No written history of the area
that is now O'Fallon exists prior to 1673. Indians
may have inhabited the area as early as 8,000-12,000
B.C. The "Mississippian" culture of Native Americans
flourished in the area between 900 and 1350
B.C. After the decline of that culture there was a
small presence of Native Americans in this area.
The first recorded presence of Europeans in St. Charles County occurred in June of 1673 when Father Jacques Marquette and his companion, Louis Joliet, discovered the muddy waters of the Missouri River flowing into the Mississippi. The French claimed the territory that the Missouri River drained into and by the 1770's a few French settlers were living in St. Charles County, following the paths of the earlier French fur traders.
In 1770 France formally surrendered possession of Upper Louisiana to Spain. The Spanish continued the fur trading policies of the French and established their own territorial government but Spain's formal control of the area was weak. The territory was returned to France for a short time from 1800 until the Louisiana Purchase when the territory officially came under American control.

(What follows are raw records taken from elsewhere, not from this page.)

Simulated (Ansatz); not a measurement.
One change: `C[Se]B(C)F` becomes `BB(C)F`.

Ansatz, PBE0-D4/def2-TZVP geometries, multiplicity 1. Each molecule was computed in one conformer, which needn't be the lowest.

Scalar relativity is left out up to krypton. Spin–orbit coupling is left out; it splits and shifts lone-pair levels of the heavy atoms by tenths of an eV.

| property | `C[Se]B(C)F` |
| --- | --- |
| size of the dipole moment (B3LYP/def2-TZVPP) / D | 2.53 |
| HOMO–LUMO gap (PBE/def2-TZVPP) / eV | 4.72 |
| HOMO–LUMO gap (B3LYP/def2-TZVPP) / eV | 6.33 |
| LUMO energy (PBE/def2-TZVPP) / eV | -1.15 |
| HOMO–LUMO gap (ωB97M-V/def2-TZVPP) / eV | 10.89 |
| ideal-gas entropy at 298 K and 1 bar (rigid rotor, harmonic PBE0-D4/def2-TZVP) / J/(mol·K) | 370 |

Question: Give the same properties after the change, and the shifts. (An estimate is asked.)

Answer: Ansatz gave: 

In the late 1790's Anglo-Americans started crossing the Mississippi River into what is today St. Charles County. Most of them came from Kentucky, Tennessee and Virginia. The French inhabitants of St. Charles County preferred the fur trade to farming which, according to Meriwether Lewis, they regarded as a "degrading occupation." The American settlers from Kentucky and the other states of the upland south were much more interested in agriculture. Daniel Boone, his wife, children, adopted children, and other family members migrated to southern St. Charles County where his oldest living son held a land grant from 1797. Daniel Boone was invited by the Spanish government to migrate to this area they called New Spain along with a number of other settlers with the promise of large tracts of land should he encourage other families to migrate as well.